Trade Street weighs a lot less today.

What appeared to be thousands of kids, lining both sides of Trade Street, parts of Poinsett and side streets School, Randall and Victoria emptied tubs and hundreds of bags of candy and 30 pounds of pop corn kernels popped as fresh popcorn.

It was the largest turnout for Halloween on Trade.

Downtown Greer was a fashion hub for Halloween costumes representing virtually every imaginable princess, super hero, cartoon characters and villain on planet earth. A three-layer cake waltzed down Trade while an infant dressed as an old lady complete with white hair (cotton balls), glasses, and a broach pinned to an elderly-styled sweate was a hit with many.

Dance Visions performed a variety of dances to entertain a large segment of the crowd.

The best seats of the evening were outdoors diners at BIN112 who enjoyed the parade of children.

There are still two days remaining until Halloween on Saturday.

Here are some reminders for trick or treaters traveling to their destination or walking through neighborhoods.

• Be on alert for children running in between parked cars and crossing the street in the middle of the block.

• Avoid tailgating. The car in front of you may be following along with children as they trick-or-treat.

• Use your car’s hazard lights to alert other drivers if you are dropping off your children.

• Avoid distractions while driving. Turn the radio off, put away the smart phone and pull over if you need to direct attention to kids in the back seat. 

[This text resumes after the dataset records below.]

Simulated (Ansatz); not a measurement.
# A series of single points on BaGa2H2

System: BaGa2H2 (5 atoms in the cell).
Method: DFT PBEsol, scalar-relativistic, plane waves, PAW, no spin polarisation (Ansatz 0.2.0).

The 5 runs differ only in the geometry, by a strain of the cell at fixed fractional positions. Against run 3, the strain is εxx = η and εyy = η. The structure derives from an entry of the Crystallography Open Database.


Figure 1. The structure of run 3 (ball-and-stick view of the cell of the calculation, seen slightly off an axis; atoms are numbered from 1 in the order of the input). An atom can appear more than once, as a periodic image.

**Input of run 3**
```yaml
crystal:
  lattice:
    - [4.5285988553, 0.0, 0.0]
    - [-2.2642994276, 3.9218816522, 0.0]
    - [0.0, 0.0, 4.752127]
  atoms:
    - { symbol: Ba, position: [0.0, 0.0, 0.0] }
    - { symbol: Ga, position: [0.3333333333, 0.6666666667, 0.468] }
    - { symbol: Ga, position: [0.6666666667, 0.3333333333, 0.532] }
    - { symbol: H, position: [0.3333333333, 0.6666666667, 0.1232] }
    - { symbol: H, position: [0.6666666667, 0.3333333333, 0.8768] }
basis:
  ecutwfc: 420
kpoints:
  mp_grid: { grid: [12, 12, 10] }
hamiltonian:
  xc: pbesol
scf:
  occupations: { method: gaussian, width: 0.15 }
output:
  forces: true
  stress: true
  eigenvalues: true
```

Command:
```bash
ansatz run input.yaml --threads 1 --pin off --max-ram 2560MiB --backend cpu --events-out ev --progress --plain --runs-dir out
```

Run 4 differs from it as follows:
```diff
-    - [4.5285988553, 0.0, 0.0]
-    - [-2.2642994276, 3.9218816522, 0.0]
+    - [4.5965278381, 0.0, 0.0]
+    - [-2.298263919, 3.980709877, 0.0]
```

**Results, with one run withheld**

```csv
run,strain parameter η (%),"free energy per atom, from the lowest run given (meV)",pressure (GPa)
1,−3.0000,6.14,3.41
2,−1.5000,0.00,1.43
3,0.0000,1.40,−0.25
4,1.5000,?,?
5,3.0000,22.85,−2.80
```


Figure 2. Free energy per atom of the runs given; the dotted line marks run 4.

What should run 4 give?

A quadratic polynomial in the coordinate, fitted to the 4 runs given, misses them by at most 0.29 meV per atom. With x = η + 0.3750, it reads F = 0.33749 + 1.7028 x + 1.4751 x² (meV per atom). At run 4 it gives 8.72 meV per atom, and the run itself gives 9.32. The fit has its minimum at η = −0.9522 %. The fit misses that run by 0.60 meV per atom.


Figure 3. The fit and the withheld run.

• Remember to slow down, especially in residential areas. It's not worth jeopardizing your safety or the safety of our children.

• Leave early. From school and local park district activities to neighborhood and family parties, Halloween can be an action-packed day. Leave yourself plenty of time so you don't have to rush. Ten or fifteen extra minutes can make a big difference.

• Encourage your children to carry a flashlight or wear reflective gear on their costume so they are more visible to people who are driving.